Below is a list of the recent M&A activity in the market. What has stood out is the healthy premiums being paid by the acquirer when it comes to M&A activity with listed companies. It’s also worth noting how active foreign private equity firms have been. Given how woeful conditions are globally for private equity firms, the author would suggest this dynamic continues.

As the former head of KKR, Henry Kravis, noted, “the opportunities in Japan are like the opportunities I saw in the US in the late 1970s and early 1980s.” The bidding wars will only get more competitive as more US based global PE firms set up an office in Tokyo.

Parent-Child Dynamics

Parent-child stock listings in Japan refer to situations where a parent company and its subsidiary are both publicly traded. Other countries also have parent-child listings, but Japan's approach has been shaped by its historical business practices, such as keiretsu (corporate groupings) and cross-shareholding arrangements.

This structure has traditionally faced criticism for potential conflicts of interest and concerns about minority shareholder rights. Recent reforms, such as updates to Japan's Corporate Governance Code, aim to address these issues by encouraging companies to unwind such listings and improve governance standards.

Companies are already improving asset efficiency and focusing on core competencies. And there is an active movement amongst corporates to sell non-core businesses and make subsidiaries wholly owned.

For example, Nippon Steel announced in January 2025 that it would make Sanyo Special Steel, a specialty steel manufacturer, a wholly owned subsidiary. Sanyo Special Steel received a tender offer bid (TOB) at a premium exceeding 40% compared to the closing price the day before the announcement.

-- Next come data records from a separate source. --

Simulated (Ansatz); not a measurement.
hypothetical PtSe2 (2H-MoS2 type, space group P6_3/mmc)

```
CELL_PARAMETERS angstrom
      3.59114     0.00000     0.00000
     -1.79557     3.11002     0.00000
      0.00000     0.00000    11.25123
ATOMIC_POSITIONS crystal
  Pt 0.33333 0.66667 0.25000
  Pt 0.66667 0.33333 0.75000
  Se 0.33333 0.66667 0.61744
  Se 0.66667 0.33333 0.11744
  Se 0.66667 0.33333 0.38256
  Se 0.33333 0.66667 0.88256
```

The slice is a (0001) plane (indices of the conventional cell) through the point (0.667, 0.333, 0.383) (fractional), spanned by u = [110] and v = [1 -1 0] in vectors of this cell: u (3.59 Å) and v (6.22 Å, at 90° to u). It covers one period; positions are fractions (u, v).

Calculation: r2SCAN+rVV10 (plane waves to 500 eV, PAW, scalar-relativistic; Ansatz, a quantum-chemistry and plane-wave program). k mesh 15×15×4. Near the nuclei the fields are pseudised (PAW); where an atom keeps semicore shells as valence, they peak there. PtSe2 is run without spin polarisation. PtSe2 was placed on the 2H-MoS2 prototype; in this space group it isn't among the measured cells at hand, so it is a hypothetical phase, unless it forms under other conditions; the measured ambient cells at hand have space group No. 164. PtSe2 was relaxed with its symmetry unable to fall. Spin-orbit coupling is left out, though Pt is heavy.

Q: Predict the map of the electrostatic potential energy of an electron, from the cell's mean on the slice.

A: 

Similarly, Aeon announced the complete acquisition of Aeon Mall, which operates shopping centers and Aeon Delight, which handles shopping center maintenance. Aeon Delight received a 15% premium while AEON Mall will be acquired through a share exchange.

As a strategy, the author would suggest having the parent-child listings on your radar. Some are obvious. You just need patience. Sanyo Special Steel was a good example. Nippon Steel is under pressure to improve its ROE. When the US Steel merger failed, the author told his clients it was just a matter of time before it re-focused on its subsidiaries back home.